How to Steal $12 Million in Diamonds: Not So Fast

| 09 Nov 2018 | 01:49

For decades I’ve dodged a bullet; jury duty. I’ve been rejected because of relatives in the legal business. Once I was rejected for confessing to being an avid reader. This time around, I was called to do my civic duty. In the scheme of things, when you think of the risky service of police officers, military personnel, and firefighters, offering for a few (paid) weeks on a case is a minor inconvenience. If not me, who? If not now, when?

This crime occurred close to home; the Diamond District. The two on trial were merchants who were alleged to be in cahoots with ten others who pleaded guilty of conspiracy to defraud victims out of $12 million worth of diamonds.

During the trial we received a crash course on the tools and identifiers for how diamonds are chosen, bought and sold. I learned about how to launder money, say a few million dirty dollars, at a casino. Another technique the conspirators used was to give friends cash in exchange for a check written from their businesses to the conspirator’s company business.

One portion of the conspiracy took place in Bombay’s Diamond Bourse. This is the world’s largest diamond exchange with a total of three million square feet of office and storage space, and about 2500 large and small traders. Some 20,000 to 30,000 people visit daily.

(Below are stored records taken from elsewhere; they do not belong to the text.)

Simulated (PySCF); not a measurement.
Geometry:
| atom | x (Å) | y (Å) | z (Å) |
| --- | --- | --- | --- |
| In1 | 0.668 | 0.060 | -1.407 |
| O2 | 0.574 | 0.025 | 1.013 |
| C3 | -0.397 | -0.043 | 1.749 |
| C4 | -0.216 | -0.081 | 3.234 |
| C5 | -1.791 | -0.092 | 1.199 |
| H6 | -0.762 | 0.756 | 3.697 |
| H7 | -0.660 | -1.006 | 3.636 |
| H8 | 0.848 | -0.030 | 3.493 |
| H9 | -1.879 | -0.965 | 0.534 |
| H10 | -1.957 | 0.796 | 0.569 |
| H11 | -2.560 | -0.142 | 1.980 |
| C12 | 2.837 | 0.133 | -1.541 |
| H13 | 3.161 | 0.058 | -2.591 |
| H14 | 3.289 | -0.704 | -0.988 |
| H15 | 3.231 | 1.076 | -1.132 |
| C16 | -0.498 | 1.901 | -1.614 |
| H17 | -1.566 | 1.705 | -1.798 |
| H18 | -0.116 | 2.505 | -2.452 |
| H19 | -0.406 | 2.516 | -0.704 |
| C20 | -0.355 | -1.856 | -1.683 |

The entire operation is based on trust; trust of the broker who brings you buyers, trust of the buyers based on the word of that broker, trust that a handshake called a mazal is as binding as a contract. A majority of the transactions are done with cash. If you need to launder money, you can pawn unmarked small diamonds, and you can deceive honest business owners with promises of big American dollars on credit. If you combine unmarked diamonds with cash and a handshake you’ve created a lure for the perfect crime.

Within this extremely loose environment there is one rule: a buyer company can only purchase $200,000 worth of product. This helps protect sellers and the insurers. To maximize their take these criminals created numerous fake, or shell companies, to increase the number of diamonds they could “purchase” (steal) from the sellers. The mastermind created a system, brought in a team, which included business cards, burner phones, and fake invoices to convince sellers they’d already had done business in the Bourse, and had paid on time.

One piece of evidence was a Diamond District map dotted with fake addresses garnered from the phony business cards. There really was only one office. In that office were the burner phones with phone numbers from the fake business cards. When sellers called demanding payment, anyone in that office could pretend they represented a company the seller was looking for.

When the company reps went to India, they went in pairs; one fake owner and one real appraiser. All these pairs worked with one Indian broker and his wife, whom the sellers in the Bourse knew. This couple was willing to dupe the sellers, lending their credibility to the big spenders from New York.

At first the shell companies paid cash, up front, for the diamonds. These diamonds were shipped from India to New York City. This established trust. Afterward, when the crooks returned to the Bourse, they asked for terms; 30 day, 60 day and 90 day terms. Numerous sellers, numerous companies, and many months went by, with payments coming due, and not paid for. When the Indian sellers tried to contact the New York City buyers on the cellphone numbers on the shell corporation business cards, they got vague answers, and no payments.

The government revealed, exhibit by exhibit, an autopsy of a crime. Submitted into evidence were endless invoices, signed receipts of accepted diamonds never paid for, hotel receipts, videos, fake business cards and photos of many of the conspirators dining together. Numerous vendors who were victims of the crime flew in from India to testify.

One of the final witnesses was a seller who had figured out that all the companies who’d bought from him were in cahoots. He came to America, bravely wore a “wire” (actually a high-tech FBI recording device in his pocket — it’s not 1969), and tried to convince the two defendants to go to the FBI to confess. Once a month for three months he flew over and met with the defendants, asking them to come clean to the FBI. Three times they refused. It was this testimony that showed the defendants were aware that a crime was being committed.

There are two snapshots I remember from this case. One is a chart showing the amount of money invoiced, the money paid, and the money owed by the shell companies over a period of time. On the chart’s left side the bars are small and somewhat even, with diamonds being delivered, and invoices paid. As the months pass you see an enormous amount of diamonds being “purchased,” delivered, and invoices left outstanding. At the very end of the chart the money owed to the victims is both stunning and sad.

While we all dread that jury duty notice, helping keep criminals in check is not only the responsibility of the police and the FBI. It’s our responsibility as citizens — and every four years isn’t so bad.